Kodachrome Colors

Yep, exactly. Besides, it might not even be noticable in the first place. Variances in the development process in those old days might have a much larger influence on color fidelity than this.

Interesting question. Here’s a plot of the digitized data from the Kodachrome 25 data sheet,

and here’s the equivalent one for Ektachrome 100D:

Comparing the dye’s spectra separately, one gets for the yellow dyes:

This is the comparision for the magenta ones:

and finally for the cyan dyes:

There is indeed not too much difference how the dye spectra behave over the interesting wavelength range.

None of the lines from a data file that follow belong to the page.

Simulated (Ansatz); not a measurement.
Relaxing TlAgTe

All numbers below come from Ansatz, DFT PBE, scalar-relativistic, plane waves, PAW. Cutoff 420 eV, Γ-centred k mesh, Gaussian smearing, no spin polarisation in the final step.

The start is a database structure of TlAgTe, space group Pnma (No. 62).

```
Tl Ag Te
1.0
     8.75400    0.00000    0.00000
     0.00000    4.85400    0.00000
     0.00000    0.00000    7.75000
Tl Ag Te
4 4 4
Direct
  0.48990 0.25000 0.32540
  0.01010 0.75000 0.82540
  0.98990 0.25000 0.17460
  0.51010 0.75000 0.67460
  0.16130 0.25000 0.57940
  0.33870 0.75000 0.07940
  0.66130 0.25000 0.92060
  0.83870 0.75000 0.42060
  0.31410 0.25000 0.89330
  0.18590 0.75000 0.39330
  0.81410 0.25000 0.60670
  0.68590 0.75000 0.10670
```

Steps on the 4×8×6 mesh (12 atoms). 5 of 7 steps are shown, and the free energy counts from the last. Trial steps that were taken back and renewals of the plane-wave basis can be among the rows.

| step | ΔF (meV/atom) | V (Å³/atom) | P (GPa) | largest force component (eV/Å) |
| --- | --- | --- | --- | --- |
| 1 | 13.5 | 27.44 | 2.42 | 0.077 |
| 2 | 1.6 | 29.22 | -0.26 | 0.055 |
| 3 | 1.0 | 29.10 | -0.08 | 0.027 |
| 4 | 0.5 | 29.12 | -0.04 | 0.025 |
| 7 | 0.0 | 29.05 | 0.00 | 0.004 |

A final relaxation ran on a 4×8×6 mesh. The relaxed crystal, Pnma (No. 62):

Some commercial scanners do use rather narrow interference-based bandpass filters. I am more interested on whether the Swiss setup (described in the DIASTOR-paper) does make any sense. Frankly, I think not. Here are some illumination spectra I generally play around with:


You might be interested in the yellow curve. Comparing this to the Swiss illumination choice, it’s obvious that your narrowband setup delivers power on all wavelengths. The Swiss illumination (if I used the correct numbers - need to check this again) has however an annoying dip between 610 nm and 620 nm. In other words: basically features a blind spot. No 3D-LUT can recover from this.

I do not think that this issue is too crucial, given the broad dye spectra, but this is exactly what I am interested in.

Certainly the scan quality depends on the placement of the three narrowband LEDs - that’s what I discovered when I started to look into film scanning. My original setup was very similar to the Swiss one, a later one more like your own setup, yielding better results.